(Trinidad Guardian) One of the men who appeared in an ISIS video speaking about life in Trinidad and Tobago has been captured fighting with ISIS in Syria.
Several international news agencies, including the BBC and New York Times named him as 35-year-old Zaid Abed al-Hamid.
The U.S-backed Syrian Democratic Forces confirmed the capture on Sunday.
Al-Hamid is believed to have had dual citizenship, as he spent several years living in the United States.
The New York Times reports that his name appears in a database of 130 Trinidadians who joined the Islamic State that is maintained by Simon Cottee, a senior lecturer in criminology at the University of Kent who tracks the group.
Cottee is working on a book about ISIS fighters from the Caribbean nation.
Hamid had been identified as an extremist since at least 2011, the report said.
According to Cottee’s database, Hamid joined the terrorist group on April 6, 2014, along with his wife and his three children.
He appeared in an ISIS video, sitting by a stream, speaking about how his family could not practice their faith in Trinidad.
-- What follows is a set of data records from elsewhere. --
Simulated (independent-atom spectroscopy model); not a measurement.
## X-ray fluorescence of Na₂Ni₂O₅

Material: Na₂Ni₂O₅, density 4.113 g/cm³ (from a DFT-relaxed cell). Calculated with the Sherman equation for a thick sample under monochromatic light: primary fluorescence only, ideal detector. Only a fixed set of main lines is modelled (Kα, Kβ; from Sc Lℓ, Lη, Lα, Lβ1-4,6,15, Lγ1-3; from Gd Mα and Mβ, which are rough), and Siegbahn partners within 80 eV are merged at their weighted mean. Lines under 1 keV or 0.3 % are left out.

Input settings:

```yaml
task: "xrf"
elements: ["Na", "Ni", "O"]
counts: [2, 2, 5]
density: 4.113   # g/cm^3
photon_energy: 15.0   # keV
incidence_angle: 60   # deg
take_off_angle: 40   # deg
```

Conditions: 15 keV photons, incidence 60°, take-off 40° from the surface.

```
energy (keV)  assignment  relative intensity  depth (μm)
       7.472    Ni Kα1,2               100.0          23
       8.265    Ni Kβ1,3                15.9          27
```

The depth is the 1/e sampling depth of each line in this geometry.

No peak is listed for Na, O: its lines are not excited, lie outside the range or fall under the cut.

The newspaper reported that a similarly spelled name — Zaid Abdul-Hamid — appears in a cache of ISIS registration forms indicating that he provided a reference for a recruit from Trinidad and Tobago when that recruit joined the group in 2014.
The form indicates that Abdul-Hamid was in Raqqa, Syria, at that time.
The other person captured has been identified as 34-year-old Warren Christopher Clark, aka Abu Mohammad al-Ameriki, who formerly taught in Texas.